[libvirt-users] QEMU interface type=ethernet

With Libvirt under modern kernels, you can't use <interface type='ethernet'> unless QEMU is running as root. Running qemu as root is not ideal, but I was able to track down the issue to this linux change: http://git.kernel.org/cgit/linux/kernel/git/torvalds/linux.git/commit/?id=ca... Which means that if you're seeing errors like this: 2015-03-02T18:00:51.243477Z qemu-kvm: -netdev tap,script=/tmp/vnet380622.sh,id=hostnet1: could not open /dev/net/tun: Operation not permitted 2015-03-02T18:00:51.243518Z qemu-kvm: -netdev tap,script=/tmp/vnet380622.sh,id=hostnet1: Device 'tap' could not be initialized They can be resolved like this: 1) Edit /etc/libvirt/qemu.conf, and add "/dev/net/tun" to the cgroup_device_acl option 2) Run: setcap cap_net_admin+eip /bin/qemu-system-x86_64 This will give QEMU CAP_NET_ADMIN when it runs. Make sure you review `man capabilities` to see what capabilities this actually gets qemu. The downside here is that in the event a guest somehow breaks out of qemu, CAP_NET_ADMIN gives them a bunch of scary permissions that could result in you having a seriously bad day (it's enough permissions to MITM all the machine's traffic, which could easily result in compromise) It looks to me like libvirt already has the ability to create tap devices and pass them into qemu (src/util/virnetdevtap.c - virNetDevTapCreateInBridgePort), however you need to actually be using a bridged network to do this. There is no way to have libvirt just create a tap device and leave the rest to user defined scripts. I don't think I have the necessary knowledge to add that feature in a generic way, but it seems like it would be pretty handy. I'll probably just work around it by removing the virNetDevBridgeAddPort call from our version of libvirt.

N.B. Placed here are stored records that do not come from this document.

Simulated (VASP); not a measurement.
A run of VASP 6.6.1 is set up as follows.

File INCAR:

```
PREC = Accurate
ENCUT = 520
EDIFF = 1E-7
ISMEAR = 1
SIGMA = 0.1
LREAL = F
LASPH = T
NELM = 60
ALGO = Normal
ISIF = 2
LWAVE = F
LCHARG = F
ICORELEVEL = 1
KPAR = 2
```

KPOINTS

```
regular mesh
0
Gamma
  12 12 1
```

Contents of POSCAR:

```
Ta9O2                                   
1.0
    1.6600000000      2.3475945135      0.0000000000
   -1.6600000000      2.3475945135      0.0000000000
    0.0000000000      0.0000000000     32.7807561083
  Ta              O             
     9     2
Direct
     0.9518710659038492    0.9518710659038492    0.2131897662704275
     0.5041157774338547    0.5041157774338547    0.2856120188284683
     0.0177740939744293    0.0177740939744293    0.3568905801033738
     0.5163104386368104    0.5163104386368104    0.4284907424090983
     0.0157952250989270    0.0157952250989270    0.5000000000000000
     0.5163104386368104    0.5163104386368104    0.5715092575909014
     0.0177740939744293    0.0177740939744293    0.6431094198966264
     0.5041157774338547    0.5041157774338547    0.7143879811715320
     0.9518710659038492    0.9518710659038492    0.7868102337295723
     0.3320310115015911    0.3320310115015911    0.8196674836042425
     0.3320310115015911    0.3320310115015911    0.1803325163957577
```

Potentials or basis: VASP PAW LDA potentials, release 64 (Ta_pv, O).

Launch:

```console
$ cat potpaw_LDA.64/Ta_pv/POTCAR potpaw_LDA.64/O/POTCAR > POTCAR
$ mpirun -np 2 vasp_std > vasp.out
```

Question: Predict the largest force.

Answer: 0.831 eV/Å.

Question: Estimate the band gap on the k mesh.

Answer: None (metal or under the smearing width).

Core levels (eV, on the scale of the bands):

On 3/2/2015 1:41 PM, Brian Rak wrote:
With Libvirt under modern kernels, you can't use <interface type='ethernet'> unless QEMU is running as root.
Running qemu as root is not ideal, but I was able to track down the issue to this linux change:
http://git.kernel.org/cgit/linux/kernel/git/torvalds/linux.git/commit/?id=ca...
Which means that if you're seeing errors like this:
2015-03-02T18:00:51.243477Z qemu-kvm: -netdev tap,script=/tmp/vnet380622.sh,id=hostnet1: could not open /dev/net/tun: Operation not permitted 2015-03-02T18:00:51.243518Z qemu-kvm: -netdev tap,script=/tmp/vnet380622.sh,id=hostnet1: Device 'tap' could not be initialized
They can be resolved like this:
1) Edit /etc/libvirt/qemu.conf, and add "/dev/net/tun" to the cgroup_device_acl option 2) Run: setcap cap_net_admin+eip /bin/qemu-system-x86_64
This will give QEMU CAP_NET_ADMIN when it runs. Make sure you review `man capabilities` to see what capabilities this actually gets qemu.
The downside here is that in the event a guest somehow breaks out of qemu, CAP_NET_ADMIN gives them a bunch of scary permissions that could result in you having a seriously bad day (it's enough permissions to MITM all the machine's traffic, which could easily result in compromise)
It looks to me like libvirt already has the ability to create tap devices and pass them into qemu (src/util/virnetdevtap.c - virNetDevTapCreateInBridgePort), however you need to actually be using a bridged network to do this. There is no way to have libvirt just create a tap device and leave the rest to user defined scripts.
I don't think I have the necessary knowledge to add that feature in a generic way, but it seems like it would be pretty handy. I'll probably just work around it by removing the virNetDevBridgeAddPort call from our version of libvirt.
In IRC, I was directed to this patch: https://www.redhat.com/archives/libvir-list/2015-February/msg01212.html ... which does exactly what I was looking for. It doesn't build cleanly in that state, but it's pretty trivial fix (needs actualType added to the function definition for qemuNetworkIfaceConnect and the two calls modified)

2015-03-02 23:41 GMT+03:00 Brian Rak <brak@gameservers.com>:
In IRC, I was directed to this patch: https://www.redhat.com/archives/libvir-list/2015-February/msg01212.html ... which does exactly what I was looking for. It doesn't build cleanly in that state, but it's pretty trivial fix (needs actualType added to the function definition for qemuNetworkIfaceConnect and the two calls modified)
I send new patch version one day ago and it waiting for review. -- Vasiliy Tolstov, e-mail: v.tolstov@selfip.ru jabber: vase@selfip.ru

On 3/3/2015 1:49 AM, Vasiliy Tolstov wrote:
2015-03-02 23:41 GMT+03:00 Brian Rak <brak@gameservers.com>:
In IRC, I was directed to this patch: https://www.redhat.com/archives/libvir-list/2015-February/msg01212.html ... which does exactly what I was looking for. It doesn't build cleanly in that state, but it's pretty trivial fix (needs actualType added to the function definition for qemuNetworkIfaceConnect and the two calls modified)
I send new patch version one day ago and it waiting for review.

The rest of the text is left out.